FAMILY: My Brother Scares Me
Letter #: 377367
Category: Family

Original Letter

sad  I am 12 years old and my family is very distant from me. I am the only girl in my family, and my brother is 'mentaly disabled'. What i mean by that is that he can see normal to people, but he has ADD and ADHD. He is addicted to girls and their bodies. When we were little he would try to 'wrestle' with me. he is 16. He scares me I cant even have my own room because of him!! He scares me... When he gets mead he gets violent what should i do? I have an agency working with me about this but I am afraid to tell them anything. Help!frown

Elder Response

For a 12-year-old, Ann, you write amazingly clearly and well. You obviously have talent, and I hope that, as you move through your education and into a career, you take advantage of this gift!

I'm very sorry that you are dealing with such a difficult and disturbing problem. Home should be the place where you feel safe and comfortable, not somewhere that you have to be afraid of things.

You say that you are working with an agency, but that you're afraid to tell them anything. You need to change that. I don't know what you're afraid of, but it can't be worse than what you have now. The whole purpose of working with an agency is to keep you safe and well, and they can't do their job if they don't know what's going on. So do, please, open up with them and tell them what is happening, what you fear from your brother, and why you feel that way.

If your parents are "distant," it may be that they are preoccupied with how to deal with your brother. Often, in families with a disabled child, the "healthy" one gets neglected because the other one demands so much attention. If that's what is going on, you need to ask them for a chance to sit down together, without your brother, and talk to them about your needs. Most especially, you need a place in the home that is yours, that nobody else can invade. Your comment about not having a room of your own bothers me -- you should not be sharing a bedroom with your brother, and I truly hope that's not the case.

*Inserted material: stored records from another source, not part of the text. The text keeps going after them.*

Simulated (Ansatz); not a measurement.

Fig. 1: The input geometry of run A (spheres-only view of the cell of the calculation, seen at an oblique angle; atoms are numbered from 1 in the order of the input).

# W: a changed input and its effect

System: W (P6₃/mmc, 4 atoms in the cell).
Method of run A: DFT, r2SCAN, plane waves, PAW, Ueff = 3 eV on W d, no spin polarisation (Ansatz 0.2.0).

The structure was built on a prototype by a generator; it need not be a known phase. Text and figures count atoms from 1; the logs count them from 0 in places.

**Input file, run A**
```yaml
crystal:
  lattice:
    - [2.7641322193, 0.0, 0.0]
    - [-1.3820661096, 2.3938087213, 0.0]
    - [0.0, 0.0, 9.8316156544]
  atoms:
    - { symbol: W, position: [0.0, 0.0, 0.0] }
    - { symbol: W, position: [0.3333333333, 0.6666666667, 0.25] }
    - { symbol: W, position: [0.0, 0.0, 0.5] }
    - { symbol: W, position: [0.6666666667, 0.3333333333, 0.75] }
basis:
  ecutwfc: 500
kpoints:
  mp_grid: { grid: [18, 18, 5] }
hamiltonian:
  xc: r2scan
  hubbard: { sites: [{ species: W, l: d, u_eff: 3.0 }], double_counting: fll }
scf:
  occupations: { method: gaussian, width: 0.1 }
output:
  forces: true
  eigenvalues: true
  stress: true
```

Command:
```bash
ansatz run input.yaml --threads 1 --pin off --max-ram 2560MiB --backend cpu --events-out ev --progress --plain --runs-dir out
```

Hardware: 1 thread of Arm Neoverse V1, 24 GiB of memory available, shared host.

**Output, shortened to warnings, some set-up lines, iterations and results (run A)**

The most important thing in your life right now, Ann, is keeping yourself safe. If talking with your parents, and opening up to the agency people, doesn't result in some changes, then you must find some other adult to help you: your family doctor, a school counselor, even the parent of a friend. No 12-year-old is equipped to handle this kind of situation on her own, and you shouldn't be trying to do so.

I'm glad you wrote to us, and I want you to write back and let me know what is being done to change your situation. I'm going to be thinking of you, and watching for your letter. I truly care about you, and want you to be safe and comfortable -- and I won't be comfortable until I know things are getting better for you! So do keep me posted.